A previous post, Rolling Blackouts to Benefit South Africa, hypothesised that the strong reaction to the rolling blackouts Eskom was forced to implement has resulted in urgent
action which will in the medium term ensure South Africa has the energy systems it needs for its long term development.
In 2004 the three major users of electricity in South Africa were Industry (64.6%), Residential (17.4%) and Commerce (12.0%). It was therefore logical that once Eskom, with the “urging” of Government, faced the situation and took co-ordinated action it went to industry.
Discussions with industries and especially the large users in mining and manufacturing, were based on Eskom admitting that it was unable to guarantee supplies to industry, presenting a long term plan of action and requesting that industry manage itself to achieve an immediate 10% reduction in its consumption.
Industry supported the request although it lead to week long shut downs of a number of mines which were unable to immediately reduce their consumption without effecting the complete process.

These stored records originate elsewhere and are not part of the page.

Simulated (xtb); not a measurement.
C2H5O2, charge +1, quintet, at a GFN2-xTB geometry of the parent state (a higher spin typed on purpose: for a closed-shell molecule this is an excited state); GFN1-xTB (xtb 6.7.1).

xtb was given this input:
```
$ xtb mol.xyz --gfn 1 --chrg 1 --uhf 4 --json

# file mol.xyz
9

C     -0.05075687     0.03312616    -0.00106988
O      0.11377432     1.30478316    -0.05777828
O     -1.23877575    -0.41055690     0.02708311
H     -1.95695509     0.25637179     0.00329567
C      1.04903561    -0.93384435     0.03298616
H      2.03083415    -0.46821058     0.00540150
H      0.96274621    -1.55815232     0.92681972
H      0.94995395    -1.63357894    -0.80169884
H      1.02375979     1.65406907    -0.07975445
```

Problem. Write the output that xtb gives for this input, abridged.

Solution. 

This was termed Phase 1 of the National Emergency Response Plan and was mainly aimed at stabilising the system to avoid catastrophic shut downs that could result from instability induced by too small a margin between demand and supply.
At the same time Eskom was taking emergency steps to improve power station availability and coal supply as well as preparing managed power shedding in the residential and commercial sectors. These together allowed Eskom to get through its peak demand from May to July without any major unplanned shutdowns. Thus successfully implementing Phase 2 of the National Emergency Response Plan.
Although industry supported the plan, it became evident that it was the large company’s whose cut backs allowed Eskom to achieve its targets. Smaller industry seems not to have reached the 10% reduction, but will presumably reduce consumption in response to tariff hikes.
In 2007, South Africa had one of the lowest electricity costs in the world, of only 3.5 US cents/kWh, compared to 9.5 for the USA, 13.0 for Germany and 23.0 for Denmark. Projects focussing on energy conservation were often not viable and received little attention. However, Eskom has just been awarded a 27.5% increase for the 2008/09 year by the electricity regulator, although it had requested a 53% increase. This along with the increasing capital investment planned, makes it certain that South Africa will have large tariff increase for some time.
Industry will essentially be forced to increase its energy efficiency to remain competitive. On the positive side this will contribute to decreasing electricity demand and to reducing South Africa’s high carbon emissions.
Photo Credit: From Eskom’s online press pack – from Media Room button on right hand menu.


I will look forward to articles on alternative energy projects in South Africa. Some time ago, I came across solar technology product development coming out of a South African University (the name of which escapes me at the moment. The product was light weight, and cost effective. I can’t imagine why the South African and, indeed, huge areas of Africa are not going full speed ahead on solar energy technology. The illustration heading this article seems to convey a terribly badly affected air quality associated with the current coal based system.
I am planning more posts on the energy situation in South Africa. One of them is likely to be on household energy. For instance it is estimated that 8% of South Africa’s energy consumption is derived from burning biomass in the house – thats the renewable energy that shows in the stats. Coal and wood fires used in poor households is in part responsible for the air quality you picked up in the image.